History of the Peloponnesian War

Thucydides

Thucydides. History of the Peloponnesian War. Crawley, Richard, translator. London and Toronto: J. M. Dent and Sons Ltd.; New York: E. P. Dutton and Co., 1914.

Of the islanders round Peloponnese, the Cephallenians and Zacynthians accompanied the Athenians as independent allies, although their insular position really left them little choice in the matter, owing to the maritime supremacy of Athens, while the Corcyraeans, who were not only Dorians but Corinthians, were openly serving against Corinthians and Syracusans, although colonists of the former and of the same race as the latter, under color of compulsion, but really out of free will through hatred of Corinth.

The Messenians, as they are now called in Naupactus and from Pylos, then held by the Athenians, were taken with them to the war. There were also a few Megarian exiles, whose fate it was to be now fighting against the Megarian Selinuntines.

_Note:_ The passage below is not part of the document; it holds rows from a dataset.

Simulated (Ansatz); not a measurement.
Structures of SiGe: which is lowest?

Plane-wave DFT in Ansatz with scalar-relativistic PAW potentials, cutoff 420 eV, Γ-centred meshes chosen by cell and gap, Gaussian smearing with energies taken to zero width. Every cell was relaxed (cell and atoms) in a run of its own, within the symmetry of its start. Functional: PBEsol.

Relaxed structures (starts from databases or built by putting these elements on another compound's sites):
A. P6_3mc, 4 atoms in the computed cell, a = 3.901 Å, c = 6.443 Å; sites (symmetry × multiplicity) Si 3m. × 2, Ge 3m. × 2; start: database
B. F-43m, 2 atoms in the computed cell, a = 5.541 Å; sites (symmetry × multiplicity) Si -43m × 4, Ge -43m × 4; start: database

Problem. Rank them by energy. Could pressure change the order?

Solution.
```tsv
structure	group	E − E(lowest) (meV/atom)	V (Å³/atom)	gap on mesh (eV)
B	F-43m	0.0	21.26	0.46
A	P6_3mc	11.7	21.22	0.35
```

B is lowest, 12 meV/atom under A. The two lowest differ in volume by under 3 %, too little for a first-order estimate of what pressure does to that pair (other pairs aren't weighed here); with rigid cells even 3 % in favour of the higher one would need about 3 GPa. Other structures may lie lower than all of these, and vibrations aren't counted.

The engagement of the rest was more of a voluntary nature. It was less the league than hatred of the Lacedaemonians and the immediate private advantage of each individual that persuaded the Dorian Argives to join the Ionian Athenians in a war against Dorians; while the Mantineans and other Arcadian mercenaries, accustomed to go against the enemy pointed out to them at the moment, were led by interest to regard the Arcadians serving with the Corinthians as just as much their enemies as any others. The Cretans and Aetolians also served for hire, and the Cretans who had joined the Rhodians in founding Gela, thus came to consent to fight for pay against, instead of for, their colonists.